For Stratix® 10 devices: Use the sensor_req argument to specify the locations. The sensor_req includes the following fields:
  • Bits[31:9]: Reserved.
  • Bits[8:0]: Sensor mask. Specifies the TSD location.
The channels return the temperatures for the following locations:
  • Channel 0: Samples the temperature from the core fabric.
  • Channels 1- 6: Samples the temperature from the specified transceiver tile.
  • Channels 7-8: Samples the temperature from the high-bandwidth DRAM memory (HBM2) stacks.
For Agilex™ 7 and Agilex™ 5 devices: Use the sensor_req argument to specify the locations. The sensor_req includes the following fields:
  • Bits[31:28]: Reserved.
  • Bits[27:16]: Sensor Location. Specifies the TSD location.
  • Bits[15:0]: Sensor mask. Specifies the sensors to read for the sensor location specified. The response contains one word for each temperature requested. If omitted, the command reads channel 0. The least significant bit (lsb) corresponds to sensor 0. The most significant bit (msb) corresponds to channel 15.
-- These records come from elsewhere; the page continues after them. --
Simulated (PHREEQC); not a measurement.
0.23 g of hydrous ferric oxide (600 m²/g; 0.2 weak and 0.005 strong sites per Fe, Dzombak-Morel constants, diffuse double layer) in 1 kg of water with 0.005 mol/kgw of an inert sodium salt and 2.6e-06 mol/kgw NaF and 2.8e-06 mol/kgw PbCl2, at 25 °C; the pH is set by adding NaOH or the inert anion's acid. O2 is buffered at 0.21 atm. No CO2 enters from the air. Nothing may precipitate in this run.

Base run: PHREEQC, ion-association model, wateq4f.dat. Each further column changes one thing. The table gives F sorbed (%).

The temperature returned is a signed fixed value with 8 bits below the binary point. For example, a temperature of 10°C returns 0x00000A00. A of temperature -1.5°C returns 0xFFFFFE80.

If the bitmask specifies an invalid Location, the command returns an error code which is any value in the range 0x80000000 -0x800000FF.

For Stratix® 10 devices: Refer to the Temperature Sensor Channels and Locations in the Stratix® 10 Analog to Digital Converter User Guide for more information about sensor locations.

For Agilex™ 7 devices: Refer to the Agilex™ 7 Power Management User Guide for more information about local build-in temperature sensors.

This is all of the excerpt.